The other properties comprise residential stands and houses and these were valued by the professional valuers for half year end purposes and the open market value was US$477 500.
h. CORPORATE GOVERNANCE AND RISK MANAGEMENT
1. RESPONSIBILITY
These financial statements are the responsibility of the directors. This responsibility includes the setting up of internal control and risk management processes, which are monitored independently. The information contained in these financial statements has been prepared on the going concern basis and is in accordance with the provisions of the Companies Act (Chapter 24:03), the Banking Act (Chapter 24:20) and International Financial Reporting Standards.
2. CORPORATE GOVERNANCE
The Group adheres to principles of corporate governance derived from the King II Report, the United Kingdom Combined Code and RBZ corporate governance guidelines. The Group is cognisant of its duty to conduct business with due care and in good faith in order to safeguard all stakeholders' interests.
3. BOARD OF DIRECTORS
Board appointments are made to ensure a variety of skills and expertise on the Board. Non-executive directors are of such calibre as to provide independence to the Board. The Chairman of the Board is an independent non-executive director. The Board is supported by mandatory committees in executing its responsibilities. The Board meets at least quarterly to assess risk, review performance and provide guidance to management on both operational and policy issues.

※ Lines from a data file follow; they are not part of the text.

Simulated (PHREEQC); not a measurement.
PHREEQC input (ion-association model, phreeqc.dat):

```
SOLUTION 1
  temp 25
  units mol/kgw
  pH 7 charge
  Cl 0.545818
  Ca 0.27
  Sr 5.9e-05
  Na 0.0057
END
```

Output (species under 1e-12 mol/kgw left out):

The Board conducts an annual peer based evaluation on the effectiveness of its activities. The process involves the members evaluating each other collectively as a board and individually as members. The evaluation, as prescribed by the RBZ, takes into account the structure of the board, effectiveness of committees, strategic leadership, corporate social responsibility, attendance and participation of members and weaknesses noted. Remedial plans are invoked to address identified weaknesses with a view to continually improve the performance and effectiveness of the Board and its members.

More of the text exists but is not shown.